Introduction
Python has an amazing progress bar library tqdm. In a for loop or a map statement, tqdm
allows the user to know how much time is needed for the loop to end. Though simple, this happens to be very useful when performing treatment on a dataset with hundreds of thousands of lines.
76%|████████████████████████████ | 7568/10000 [00:33<00:10, 229.00it/s]
[##############-------------------------] 38.00% ending in : 3.21s
Regarding machine learning pipelines, Python does a great job. However, it lacks the power of compiler. First, pre-treatment of the data is sometimes done using functions written in pure Python, not particularly fast.
But more important, imagine the following pipeline in OCaml:
let new_text = my_text
|> Str.split
|> List.map fix_spelling
|> remove_stopwords
|> List.map vectorize
|> FloatArray.average
Maybe these functions do not really exist, but a sentence (my_text
) is splitted in a list of words, the spelling of each word is fixed (List.map fix_spelling
), the stopwords are removed, the words are vectorized (with something like word2vec) and at last, the list of vectorized words is averaged. It is pretty clear that we input a sentence (a string
) and return a float array
.
Now imagine that for some reason, the pipeline is misspelled in something like this:
let new_text = my_text
|> Str.split
|> List.map fix_spelling
|> List.map vectorize
|> remove_stopwords
|> FloatArray.average
The compiler would immediatly complain that remove_stopwords
does not apply to float array list
(but was expecting a string list
). On the other hand, depending on the implementation, it may take a while for the same program in Pyhton to realize that some steps cannot be performed.
Therefore, I believe that OCaml could be an amazing fit for machine learning: the computing intensive libraries (random forests, SVMs…) can be implemented in another language (which is the case with scikit-learn) and the pipeline would be much more robust in OCaml.

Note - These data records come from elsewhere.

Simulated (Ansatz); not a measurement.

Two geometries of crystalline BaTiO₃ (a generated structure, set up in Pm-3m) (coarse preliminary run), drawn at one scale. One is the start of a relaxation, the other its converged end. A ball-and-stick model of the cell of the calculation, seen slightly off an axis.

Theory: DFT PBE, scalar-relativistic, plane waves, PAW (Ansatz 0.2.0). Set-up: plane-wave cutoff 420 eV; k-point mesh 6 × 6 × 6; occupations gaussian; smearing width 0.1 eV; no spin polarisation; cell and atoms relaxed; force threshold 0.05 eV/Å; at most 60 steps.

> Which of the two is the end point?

As I love to use tqdm in Python, I wanted an OCaml equivalent.
OCaml functors
A functor is simply a module, which accepts another module as a parameter. Let’s look at the following module signature, a finite collection. It has a map
function, which transforms every element and a length
function. Note that length
could be inferred from map and a ref
. However, modules such as Seq allow infinite collections: they have a map function, but cannot evaluate the length of a sequence.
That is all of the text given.